A Coast Guard helicopter was expected to deliver a team of 12 salvage personnel to the Kulluk drilling rig to assess the rig for recovery operations, the Coast Guard-led United Command reported Friday.
Teams on aboard helicopters were scheduled to perform an overflight deck assessment to determine current conditions of the rig and to evaluate wildlife in the area, Unified Command said in a statement. Unified Command representatives were also scheduled to meet Friday with village leaders of the town of Old Harbor after a visit scheduled the day before was postponed due to weather conditions.
An inspection has confirmed the rig is stable and remains firmly grounded on the southeast shoreline of Sitkalidak Island, Alaska. The initial assessment by a five-member team confirmed there were no signs of low-sulfur diesel fuel or hydraulic fluid having leaked from the rig.
"Although we continue to see no signs of oil, there is still much work ahead for us to determine the Kulluk's condition," said Capt. Paul Mehler, the Coast Guard Federal On Scene Coordinator for the Kulluk response, at a Thursday news briefing in Kodiak, Alaska.
The rig grounded in an area of mud, sand and gravel on the uninhabited island Dec. 31 while being towed from Alaska to Seattle for repairs. The rig came loose Dec. 28 from the towing vessel MV Aiviq, and efforts to regain control of the rig were affected by rough seas and high waves.
The initial assessment conducted Jan. 3 by a five-person team found some wave damage to the vessel's topsides, but a number of water-tight hatches have been breached, causing water damage inside, and the team has secured some of the open hatches, said Sean Churchfield, incident commander and operators manager for Shell Alaska, at the news briefing.

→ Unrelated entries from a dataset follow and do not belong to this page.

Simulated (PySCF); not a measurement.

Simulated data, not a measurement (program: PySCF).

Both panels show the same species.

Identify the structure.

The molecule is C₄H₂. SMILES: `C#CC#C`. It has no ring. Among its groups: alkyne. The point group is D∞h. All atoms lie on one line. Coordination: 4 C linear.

The emergency and service generators have also been damaged, Churchfield said. The damage to the electrical systems means the salvage teams will have to plan around either bringing more generators in or working without power on the rig. An emergency towing system has been placed on the rig's deck. Specialized salvage equipment also has been ordered and is in route.
"I want to reiterate that there is no limited on resources, personnel or equipment, being deployed as part of the response and recovery activities," Churchfield commented.
Oil spill response equipment remains deployed, and staging areas are being established in Seward, Kodiak and Old Harbor. Vessel-based response equipment is on scene with additional assets en route, and additional overflights are being conducted to monitor the rig.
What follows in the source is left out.